Unchecked violence and destruction merely adds to injustice, distrust and hardship. Neighborhoods are scarred, vital jobs are lost and communities are devastated.
Enough. As we explore new worlds in space, we must implore ours to achieve greater diversity, inclusion and social justice.
The May 25 death of George Floyd, a black man who died after a white Minneapolis police officer pressed his knee to his neck for nearly nine minutes during an arrest, has been at the forefront of renewed outcry, anger and debate over race relations in the United States, both in regard to police and society in general.

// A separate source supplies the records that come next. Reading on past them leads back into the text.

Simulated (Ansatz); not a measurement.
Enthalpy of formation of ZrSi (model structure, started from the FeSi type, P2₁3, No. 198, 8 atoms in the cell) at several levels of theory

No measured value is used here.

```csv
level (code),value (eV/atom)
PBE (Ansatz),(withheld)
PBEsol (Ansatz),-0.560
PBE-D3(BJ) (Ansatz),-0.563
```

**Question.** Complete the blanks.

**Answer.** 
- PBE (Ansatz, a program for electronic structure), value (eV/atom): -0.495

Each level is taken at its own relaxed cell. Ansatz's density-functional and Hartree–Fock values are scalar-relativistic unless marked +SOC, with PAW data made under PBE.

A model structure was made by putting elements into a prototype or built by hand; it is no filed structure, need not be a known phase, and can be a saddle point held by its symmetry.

We can’t stand by. As a society, we wrestle with how to resolve persistent racism and violence. Transitory political denunciations have set a tone but not delivered a solution. While refinement of policing tactics show promise, denunciations of police are unproductive and dangerous because the vast majority of officers are heroes protecting all of us.
Disrespect for the rule of law jeopardizes our democracy.
We see the problem. Now let’s focus on the solution. How can we unite to make this a moment of collective action across cultural and political boundaries?
Unlike the officer standing idly by, we the people must act. I was heartened to see the citizens of La Mesa turn out to help clean their city from the debris of anarchists.
Even the sheriff in Flint, Mich., took off his riot gear and walked with peaceful protesters in solidarity. People want their anguished voices to be heard. He defused tension and created a conversation for change.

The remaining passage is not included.